That said, the advertising equation is just one force that has to be addressed.
There are other challenges, I believe, that are just as important, if not more so, to the future of newspapers.
They center on the credibility of the organization, which, to my mind, is the newspaper's greatest advantage over what passes for information in much of what the Web offers.
A recent story is interesting to consider in this light. It involves former President George W. Bush.
A hacker managed to break into the private emails of the former president and members of his family, securing personal messages, photos, even email addresses and phone numbers of extended family members, according to The Washington Post.
The website Smoking Gun, which is owned by Time Warner, posted some of the material, which had little or nothing to do with any public or official activity of the Bushes.
All of this raises a very good question: Is a public official entitled to a private life of any kind?

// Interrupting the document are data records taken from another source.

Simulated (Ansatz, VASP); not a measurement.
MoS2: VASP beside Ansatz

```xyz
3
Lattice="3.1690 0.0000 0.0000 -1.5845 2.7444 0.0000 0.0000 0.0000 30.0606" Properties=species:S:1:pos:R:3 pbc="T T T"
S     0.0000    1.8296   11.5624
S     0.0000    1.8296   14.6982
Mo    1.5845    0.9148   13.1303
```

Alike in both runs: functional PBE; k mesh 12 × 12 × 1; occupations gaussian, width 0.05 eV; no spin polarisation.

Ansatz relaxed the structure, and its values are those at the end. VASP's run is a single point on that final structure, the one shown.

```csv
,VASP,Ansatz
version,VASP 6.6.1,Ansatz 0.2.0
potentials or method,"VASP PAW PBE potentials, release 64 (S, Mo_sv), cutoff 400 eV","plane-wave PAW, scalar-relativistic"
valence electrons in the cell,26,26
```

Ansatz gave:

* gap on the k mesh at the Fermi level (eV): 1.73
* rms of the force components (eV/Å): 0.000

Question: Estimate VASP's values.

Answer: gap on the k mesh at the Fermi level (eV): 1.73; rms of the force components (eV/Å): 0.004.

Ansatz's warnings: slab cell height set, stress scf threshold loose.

Or as the Post, which wrote of the issue without linking to the Bush material, said, “Are there any standards left? From TMZ's revelations about celebrities behaving badly to high school students' test scores popping up on a local online forum, the titillating, the taboo and the personal all seem to be fair game for someone.”
I think the Post made the right decision not to publish the link.
And the explanation offered by Smoking Gun reeks of convoluted self-justification.
William Bastone, the Smoking Gun's editor and co-founder, told the Post, “The nature of the hack was so extensive and extraordinary — considering that two presidents had their emails illegally accessed — that we clearly thought it was newsworthy. We decided to use a tiny portion of the material that was illustrative of the nature of the various incursions and their seriousness.”
Yes, I would agree, hacking into the personal emails of former presidents is a big deal and if illegal, as Bastone asserts, clearly newsworthy.
Write a descriptive story? Absolutely.
But throw in some of the material that is clearly invasive of privacy with no other news purpose? I can't get there and, thankfully, neither can a number of editors beyond the Post.
Even prominent people “enjoy some right of privacy,” Richard Wald, a professor at Columbia University's school of journalism and the former president of NBC News, told the Post.
“If the hack had revealed malefaction of a great nature, you'd say, 'Thank God they published it.' But if it's just (trivial), it injures the notion of civility,” he said.
If this kind of ”news” continues to expand as the competitive value of titillation intensifies, civility won't be the only casualty.
Our credibility and respect will be. And sooner or later, there will be a pushback.
What we will be able to get through the appropriate use of online journalism will be reduced and access will become more and more restricted.
As wrong as it is, much of the public doesn't differentiate the way the industry does.
As damaging and miscast as the notion may be, many people see the media institutions with high ethical standards existing in the same professional neighborhood as Smoking Gun.
And if we desert our higher ethical course, we'll confirm their view.